Unintentionally making an error that is picked up by the financial regulator or other authorities can damage a business, damage a Financial Director’s reputation and is likely to be costly. Find out the most common major regulatory breaches and our top tips to help keep your business compliant

Regulations are regularly updated so it’s imperative that you are aware and act on these changes. This may be complicated if you work across multiple regions and countries but staying up-to-date with relevant financial regulations is crucial to ensure that your compliance strategy is relevant and pragmatic.

What are the most common major regulatory breaches?

In the UK, a FD’s worst nightmare is likely to be from breaching Financial Conduct Authority (FCA) or Prudential Regulation Authority (PRA) requirements. This many include:

  1. Insider trading: by failing to prevent or detect staff using privileged information for trading, which can result in criminal charges
  2. Financial misreporting: submitting inaccurate regulatory returns or misleading financial statements
  3. Systems or control failures: having inadequate risk management and/or compliance frameworks
  4. Client asset (CASS) breaches: mishandling client money or assets. 

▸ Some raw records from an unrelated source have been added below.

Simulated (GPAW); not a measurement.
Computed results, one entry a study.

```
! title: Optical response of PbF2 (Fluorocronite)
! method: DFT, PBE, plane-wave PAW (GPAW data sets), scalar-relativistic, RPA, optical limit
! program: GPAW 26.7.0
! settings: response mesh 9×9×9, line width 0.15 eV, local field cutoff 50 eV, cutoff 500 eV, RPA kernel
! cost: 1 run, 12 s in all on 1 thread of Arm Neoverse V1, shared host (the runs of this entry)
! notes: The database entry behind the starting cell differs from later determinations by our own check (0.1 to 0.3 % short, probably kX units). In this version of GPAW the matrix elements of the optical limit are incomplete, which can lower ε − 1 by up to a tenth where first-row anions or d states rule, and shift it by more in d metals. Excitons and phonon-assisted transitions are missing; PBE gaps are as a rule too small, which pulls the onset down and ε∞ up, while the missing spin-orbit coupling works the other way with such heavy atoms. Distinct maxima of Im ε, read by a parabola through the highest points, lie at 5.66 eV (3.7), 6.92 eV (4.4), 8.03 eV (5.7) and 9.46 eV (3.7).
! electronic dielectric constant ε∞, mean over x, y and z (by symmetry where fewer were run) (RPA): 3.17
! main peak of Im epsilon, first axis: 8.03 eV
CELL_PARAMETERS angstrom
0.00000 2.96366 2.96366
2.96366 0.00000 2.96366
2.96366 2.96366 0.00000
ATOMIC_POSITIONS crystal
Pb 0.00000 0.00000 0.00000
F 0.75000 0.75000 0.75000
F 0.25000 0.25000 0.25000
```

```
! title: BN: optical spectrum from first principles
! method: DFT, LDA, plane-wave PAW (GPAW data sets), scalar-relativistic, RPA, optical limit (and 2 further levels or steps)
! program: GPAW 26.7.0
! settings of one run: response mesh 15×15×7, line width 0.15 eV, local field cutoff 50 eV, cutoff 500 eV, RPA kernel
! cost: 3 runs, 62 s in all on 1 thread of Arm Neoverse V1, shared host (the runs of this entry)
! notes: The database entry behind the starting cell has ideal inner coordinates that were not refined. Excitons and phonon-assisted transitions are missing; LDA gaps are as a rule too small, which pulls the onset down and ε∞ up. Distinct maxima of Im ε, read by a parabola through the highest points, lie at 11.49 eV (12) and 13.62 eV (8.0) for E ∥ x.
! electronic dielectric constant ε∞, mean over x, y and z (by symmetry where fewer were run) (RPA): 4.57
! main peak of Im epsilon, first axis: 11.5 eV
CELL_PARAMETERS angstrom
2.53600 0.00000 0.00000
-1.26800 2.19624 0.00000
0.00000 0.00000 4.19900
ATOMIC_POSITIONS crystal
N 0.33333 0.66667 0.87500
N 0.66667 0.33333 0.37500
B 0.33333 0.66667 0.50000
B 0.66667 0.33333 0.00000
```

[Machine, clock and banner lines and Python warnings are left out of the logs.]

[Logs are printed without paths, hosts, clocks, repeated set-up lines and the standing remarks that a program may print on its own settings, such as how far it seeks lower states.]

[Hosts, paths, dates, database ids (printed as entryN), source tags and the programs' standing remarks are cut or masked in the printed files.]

What are the impacts from breaching regulatory requirements?

Impacts from breaching financial regulatory requirements can be severe both personally and for the company involved. Individual fines can reach millions of pounds and FDs may even face a potential prison sentence if the breach is particularly serious. Whether convicted or not, a FDs reputation is likely to be seriously damaged and it is often a career-ending moment. 

The company may also face substantial fines and is likely to face mandatory external monitoring and enforced changes to business practices. Again, reputational damage is likely which will impact clients and probably, the share price.   

What can a FD do to prevent regulatory breaches?

Here are HBs top tips for FDs to help prevent regulatory breaches. Of course, you cannot account for every action that may be taken but if a breach occurs and is investigated, having these procedures in place may help mitigate any consequences. We strongly recommend that you speak to your own accountant and legal advisors too.

  1. Stay up-to-date about the financial rules that apply to your business

HB’s Top Tip: Read industry publications or attend conferences, or sign up to alerts from regulatory agencies. You can also use compliance management software or hire experts to personally inform you about changes.

  1. Implement robust compliance frameworks with regular testing by independent, third parties or internal teams

HB’s Top Tip: implement a “three lines of defense” model where each line has clear responsibilities and reporting channels. Holding monthly cross-functional meetings between all three lines should quickly identify any issues.

  • First line: Business units conduct daily controls and checks
  • Second line: Compliance team provides oversight and monitoring
  • Third line: Internal audit conducts independent testing.
  1. Keep clear documentation of decision-making and risk assessments

HB’s Top Tip: create a standard template that captures information about each major financial decision. You could include: the rationale behind the decision, a risk assessment, the stakeholders you consulted, any supporting data or analysis, and which regulatory implications you have considered. Ensure a clear sign off on these decisions and store the template centrally.

4. Ensure that your Board and committee considers regulatory requirements during meetings

HB’s Top Tip: develop a dashboard for board meetings that tracks any outstanding regulatory actions and upcoming regulatory changes, as well as any near miss incidents and key risk indicators. You may wish to colour code key risk indicators using a traffic light scheme to focus attention.

5. Invest in an automated systems and controls reporting system

HB’s Top Tip: an automated system flags up things such as unusual trading or transaction patterns and data breaches or inconsistencies. Daily automated reports shared with the relevant stakeholders may help identify any out of the usual patterns, which will allow you to investigate further.

6. Staff training and company culture

HB’s Top Tip: Spend time talking about regulatory breaches from other companies and brainstorm if and how that could happen within your organisation. Not only does this keep everyone focused on the importance of compliance, it also helps to create an open, transparent company culture. If appropriate, share near-miss activities from your company and practice how to escalate any suspicions. 

Remember that prevention is always cheaper than cure in regulatory matters. Many firms have found that investing 1% more in compliance infrastructure saves 10% in potential fines and remediation costs.

How can we help?

HB Accountants is a registered auditor with ICAEW and our team has a raft of experience from working with organisations large and small over the past 100 years. We are always available to support your accountancy needs, support regulatory compliance, and discuss ways to boost your productivity.

If you would like to learn more about the services that we offer, discover how we can give you real confidence in the future of your business, or if you are a larger business that requires  auditing, then contact us today.  We’re accountants for business and we are here to help you grow efficiently. .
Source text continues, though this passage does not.